Saturday, May 24, 2008

NO THAT IT REALLY MATTERS, BUT......

Throughout the primary season, Hillary Clinton and Barack Obama have been in a virtual tie, in both polls and votes cast. She trails him by less than 2 percent of all delegates. She appears to lead him in ballots cast, if you count the Michigan and Florida primaries, which were not sanctioned by the Democratic National Committee and therefore don't count in the delegate tallies but still represent actual voters' preferences and therefore do count in gauging the overall popular preference. Preliminary efforts to extrapolate from voting returns and exit polls suggest that overall she has probably won a majority of registered Democrats' votes, since Obama has drawn heavily from independents. And key Democratic blocs including Hispanics, Jews, women, gays, seniors, and the white working class have all preferred her to him.

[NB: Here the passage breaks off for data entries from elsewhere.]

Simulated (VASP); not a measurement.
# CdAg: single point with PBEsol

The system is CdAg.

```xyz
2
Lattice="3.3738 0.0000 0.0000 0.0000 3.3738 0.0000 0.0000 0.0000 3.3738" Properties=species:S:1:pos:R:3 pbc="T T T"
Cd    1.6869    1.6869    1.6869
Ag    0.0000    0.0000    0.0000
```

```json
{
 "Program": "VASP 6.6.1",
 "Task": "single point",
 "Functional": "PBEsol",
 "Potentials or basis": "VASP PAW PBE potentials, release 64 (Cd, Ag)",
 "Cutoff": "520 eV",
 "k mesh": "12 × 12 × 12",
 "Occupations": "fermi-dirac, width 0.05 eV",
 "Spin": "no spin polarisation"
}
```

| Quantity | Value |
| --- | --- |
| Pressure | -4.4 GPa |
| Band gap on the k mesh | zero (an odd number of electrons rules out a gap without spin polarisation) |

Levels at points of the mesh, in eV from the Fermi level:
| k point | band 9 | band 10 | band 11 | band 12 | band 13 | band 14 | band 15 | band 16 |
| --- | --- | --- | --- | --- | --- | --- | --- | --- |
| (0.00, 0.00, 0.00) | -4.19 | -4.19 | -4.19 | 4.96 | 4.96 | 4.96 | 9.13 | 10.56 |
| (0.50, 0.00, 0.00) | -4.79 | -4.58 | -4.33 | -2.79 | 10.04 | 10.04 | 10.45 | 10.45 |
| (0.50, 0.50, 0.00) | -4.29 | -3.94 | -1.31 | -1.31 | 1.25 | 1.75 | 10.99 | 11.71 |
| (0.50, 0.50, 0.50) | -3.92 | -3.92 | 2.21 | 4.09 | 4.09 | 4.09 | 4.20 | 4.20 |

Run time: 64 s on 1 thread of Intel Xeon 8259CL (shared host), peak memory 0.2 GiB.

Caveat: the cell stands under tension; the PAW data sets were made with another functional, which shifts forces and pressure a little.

Primaries have had a major influence on nominations since only 1952, and in that period the top two rivals have reconciled on a dream ticket just twice, when John F. Kennedy chose Lyndon Johnson as his running mate in 1960 and when Ronald Reagan brought George Bush onboard in 1980. That rarity doesn't bode well for the creation of an Obama-Clinton ticket. It does, however, augur well for victory for an Obama-Clinton ticket. For both the Kennedy-Johnson and Reagan-Bush fusions offer models of how a divided party can turn debilitating rifts into assets.